YOLOv4¶
Abstract¶
There are a huge number of features which are said to improve Convolutional Neural Network (CNN) accuracy. Practical testing of combinations of such features on large datasets, and theoretical justification of the result, is required. Some features operate on certain models exclusively and for certain problems exclusively, or only for small-scale datasets; while some features, such as batch-normalization and residual-connections, are applicable to the majority of models, tasks, and datasets. We assume that such universal features include Weighted-Residual-Connections (WRC), Cross-Stage-Partial-connections (CSP), Cross mini-Batch Normalization (CmBN), Self-adversarial-training (SAT) and Mish-activation. We use new features: WRC, CSP, CmBN, SAT, Mish activation, Mosaic data augmentation, CmBN, DropBlock regularization, and CIoU loss, and combine some of them to achieve state-of-the-art results: 43.5% AP (65.7% AP50) for the MS COCO dataset at a realtime speed of 65 FPS on Tesla V100.
Results¶
performance tested on Ascend 910(8p) with graph mode
Name | Scale | BatchSize | ImageSize | Dataset | Box mAP (%) | Params | Recipe | Download |
---|---|---|---|---|---|---|---|---|
YOLOv4 | CSPDarknet53 | 16 * 8 | 608 | MS COCO 2017 | 45.4 | 27.6M | yaml | weights |
YOLOv4 | CSPDarknet53(silu) | 16 * 8 | 608 | MS COCO 2017 | 45.8 | 27.6M | yaml | weights |
performance tested on Ascend 910*(8p)
Name | Scale | BatchSize | ImageSize | Dataset | Box mAP (%) | ms/step | Params | Recipe | Download |
---|---|---|---|---|---|---|---|---|---|
YOLOv4 | CSPDarknet53 | 16 * 8 | 608 | MS COCO 2017 | 46.1 | 337.25 | 27.6M | yaml | weights |
Notes¶
- Box mAP: Accuracy reported on the validation set.
Quick Start¶
Please refer to the QUICK START in MindYOLO for details.
Training¶
- Pretraining Model¶
You can get the pre-training model trained on ImageNet2012 from here.

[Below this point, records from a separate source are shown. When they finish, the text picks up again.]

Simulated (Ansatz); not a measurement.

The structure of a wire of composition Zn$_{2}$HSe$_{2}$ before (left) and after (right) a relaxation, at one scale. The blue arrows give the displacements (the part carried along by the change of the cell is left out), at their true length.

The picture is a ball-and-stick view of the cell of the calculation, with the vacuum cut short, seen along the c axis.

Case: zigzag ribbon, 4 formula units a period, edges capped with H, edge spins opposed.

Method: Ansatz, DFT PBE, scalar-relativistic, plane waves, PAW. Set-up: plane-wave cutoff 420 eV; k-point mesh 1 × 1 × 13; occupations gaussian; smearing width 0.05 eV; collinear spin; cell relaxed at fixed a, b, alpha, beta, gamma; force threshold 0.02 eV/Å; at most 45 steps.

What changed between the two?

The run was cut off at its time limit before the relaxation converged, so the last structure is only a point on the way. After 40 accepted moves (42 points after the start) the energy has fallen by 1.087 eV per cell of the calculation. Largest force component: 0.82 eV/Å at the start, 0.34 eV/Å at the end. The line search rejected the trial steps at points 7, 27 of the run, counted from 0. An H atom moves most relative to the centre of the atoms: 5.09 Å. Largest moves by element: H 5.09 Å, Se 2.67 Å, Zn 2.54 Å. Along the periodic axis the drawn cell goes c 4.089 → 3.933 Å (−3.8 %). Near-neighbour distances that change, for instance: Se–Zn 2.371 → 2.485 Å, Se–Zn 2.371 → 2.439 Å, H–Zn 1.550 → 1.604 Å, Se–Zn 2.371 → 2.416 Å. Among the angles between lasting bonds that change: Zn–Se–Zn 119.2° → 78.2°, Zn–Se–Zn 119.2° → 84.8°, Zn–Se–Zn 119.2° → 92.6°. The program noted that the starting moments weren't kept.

To convert it to a loadable ckpt file for mindyolo, please put it in the root directory then run it
python mindyolo/utils/convert_weight_cspdarknet53.py
- Distributed Training¶
It is easy to reproduce the reported results with the pre-defined training recipe. For distributed training on multiple Ascend 910 devices, please run
# distributed training on multiple GPU/Ascend devices
msrun --worker_num=8 --local_worker_num=8 --bind_core=True --log_dir=./yolov4_log python train.py --config ./configs/yolov4/yolov4-silu.yaml --device_target Ascend --is_parallel True --epochs 320
Similarly, you can train the model on multiple GPU devices with the above msrun command. Note: For more information about msrun configuration, please refer to here.
For detailed illustration of all hyper-parameters, please refer to config.py.
Notes¶
- As the global batch size (batch_size x num_devices) is an important hyper-parameter, it is recommended to keep the global batch size unchanged for reproduction or adjust the learning rate linearly to a new global batch size.
- If the following warning occurs, setting the environment variable PYTHONWARNINGS='ignore:semaphore_tracker:UserWarning' will fix it.
multiprocessing/semaphore_tracker.py: 144 UserWarning: semaphore_tracker: There appear to be 235 leaked semaphores to clean up at shutdown len(cache))
- Standalone Training¶
If you want to train or finetune the model on a smaller dataset without distributed training, please run:
# standalone training on a CPU/GPU/Ascend device
python train.py --config ./configs/yolov4/yolov4-silu.yaml --device_target Ascend --epochs 320
Validation and Test¶
To validate the accuracy of the trained model, you can use test.py
and parse the checkpoint path with --weight
.
python test.py --config ./configs/yolov4/yolov4-silu.yaml --device_target Ascend --iou_thres 0.6 --weight /PATH/TO/WEIGHT.ckpt
Deployment¶
See here.
References¶
[1] Alexey Bochkovskiy, Chien-Yao Wang and Ali Farhadi. YOLOv4: Optimal Speed and Accuracy of Object Detection. arXiv preprint arXiv:2004.10934, 2020.